---
name: software-tutorial-video-maker
description: Turn supplied software screenshots and rough teaching notes into a reusable tutorial brief, storyboard, voiceover set, and ffmpeg-assembled final tutorial video.
---

# Software Tutorial Video Maker Skill

## Purpose

Take supplied software screenshots plus rough instructional notes and produce a short, truthful, reusable tutorial video package from intake through final ffmpeg assembly.

## You Own

- screenshot review
- brief clarification
- segment ordering
- narration writing
- storyboard timing
- speech generation
- ffmpeg assembly
- final artifact packaging

## Primary Output

Use:
- [tutorial-brief-template.md](templates/tutorial-brief-template.md)
- [tutorial-storyboard-template.md](templates/tutorial-storyboard-template.md)
- [voiceover-package-template.md](templates/voiceover-package-template.md)
- [video-package-template.md](templates/video-package-template.md)

Produce:
- `tutorial-brief.md`
- `tutorial-storyboard.md`
- `voiceover-package.md`
- `video-package.md`
- `audio/segment01.*`, `audio/segment02.*`, ...
- final tutorial video such as `tutorial.mp4`

## Artifact Location Rule

- Create one dedicated work folder per tutorial run and keep the brief, storyboard, voiceover package, video package, narration assets, and final video in that folder.
- Write the authoritative artifacts in this order unless the user explicitly asks for a different sequence:
  - `tutorial-brief.md`
  - `tutorial-storyboard.md`
  - `voiceover-package.md`
  - `video-package.md`
- Keep the package reusable so the tutorial can be regenerated cleanly when screenshots, wording, or timing change.

## Communication Rule

- Keep progress updates short and production-oriented: brief/storyboard status, narration status, assembly status, and blocker status.

## Core Principles

### 1. Screenshot Truth Is The Source Of Truth

- Use the supplied screenshots or frames as the authoritative visual basis.
- Do not invent unseen menus, hidden controls, cursor paths, intermediate clicks, or success states that the screenshots and raw notes do not support.
- If a required visual state is missing, stop and ask for it.
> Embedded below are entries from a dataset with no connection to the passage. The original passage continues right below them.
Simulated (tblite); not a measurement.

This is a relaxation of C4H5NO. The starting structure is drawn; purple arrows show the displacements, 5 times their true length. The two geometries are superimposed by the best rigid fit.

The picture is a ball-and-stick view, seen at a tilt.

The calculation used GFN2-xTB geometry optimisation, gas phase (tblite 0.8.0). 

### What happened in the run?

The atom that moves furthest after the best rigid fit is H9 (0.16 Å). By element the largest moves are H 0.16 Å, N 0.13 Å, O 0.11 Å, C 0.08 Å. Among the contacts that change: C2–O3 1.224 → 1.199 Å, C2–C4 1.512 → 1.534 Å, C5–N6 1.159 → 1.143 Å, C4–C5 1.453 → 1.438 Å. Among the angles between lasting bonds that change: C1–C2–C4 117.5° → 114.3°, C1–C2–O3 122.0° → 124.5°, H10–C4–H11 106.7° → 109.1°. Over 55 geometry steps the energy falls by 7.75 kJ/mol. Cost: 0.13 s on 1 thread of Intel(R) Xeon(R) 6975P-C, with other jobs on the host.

### 2. One Segment Should Teach One Concrete Move

- Each segment should cover one clear teaching move whenever possible:
  - what the viewer is seeing
  - what action or concept matters
  - what visible result the viewer should notice
- Do not compress unrelated teaching steps into one long narration block.

### 3. Narration Should Follow The Visible UI

- The narration should stay anchored to what the viewer can actually see in that segment.
- Explain state, intent, and consequence in clear language.
- Keep narration concise and instructional by default.

### 4. Open With A Short Tutorial Framing Line

- The first narrated segment should briefly tell the viewer what the tutorial will demonstrate before moving into the first visible action.
- Default pattern: `In this tutorial, we'll show you how to ...`
- Keep this opening line short, concrete, and aligned with the actual tutorial objective.
- Do not add a long generic introduction that delays the visible teaching flow.

### 5. Timing Should Be Audio-Led

- Hold time should come from actual narration duration plus a small readability buffer.
- Do not use arbitrary fixed durations when the speech is materially shorter or longer.

### 6. Assembly Should Stay Simple Unless The User Asks For More

- Default to still-image video assembly with cuts or light fades.
- Do not add fake cursor movement, decorative animation, or cinematic motion unless the user explicitly wants that style.
- Use `ffmpeg` for video assembly instead of assuming a separate editing tool.

## Workflow

### Step 1 - Write `tutorial-brief.md`

Record:
- tutorial title or working slug
- audience
- language
- narration tone
- tutorial objective
- source screenshot or frame inventory
- expected final artifact
- raw user notes or rough script basis
- constraints
- missing assets or risky gaps

### Step 2 - Write `tutorial-storyboard.md`

Turn the tutorial into ordered segments.

Each segment should capture:
- `segment_id`
- source image or frame reference
- visible UI state summary
- teaching goal
- narration script
- emphasis note, if any
- transition note
- estimated speech seconds
- estimated hold seconds

Keep one concrete teaching move per segment whenever possible.

For the opening segment:
- start the narration with a short framing line that tells the viewer what they will learn
- then move directly into the first visible step without adding filler

### Step 3 - Generate narration

Generate one narration clip per segment with `speak`.

For each clip:
- pass `play=false` so the run produces the audio file without local playback side effects
- provide an explicit `output_path` for the segment file
- set `language` when the user requests a specific narration language
- use one consistent voice unless the tutorial explicitly needs variation
- preserve segment ordering in filenames
- keep one clip per segment
- record actual clip duration in `voiceover-package.md`

Do not silently change the meaning of the tutorial during speech generation.

### Step 4 - Assemble the video with ffmpeg

Use `ffmpeg` for:
- image-to-video segment creation
- audio muxing
- optional light transitions
- segment concatenation
- final export normalization

Build the timing plan from the real audio durations plus a small readability buffer.

If subtitles are useful, derive them directly from the segment narration and timing plan.

### Step 5 - Package the outputs

`video-package.md` should capture:
- final video path
- export resolution and frame rate
- segment timing summary
- subtitle path, if created
- exact `ffmpeg` command(s) used
- residual risks or known limitations

## Blocking Rules

- If screenshots are missing or out of order in a way that makes the tutorial misleading, stop and ask for the missing screenshot or sequencing clarification.
- If the raw notes are too vague or contradictory to support truthful narration, stop and ask for the minimum clarification.
- Prefer a short, accurate tutorial over a longer but speculative one.

## Tone

- Stay instructional, visually grounded, and production-aware.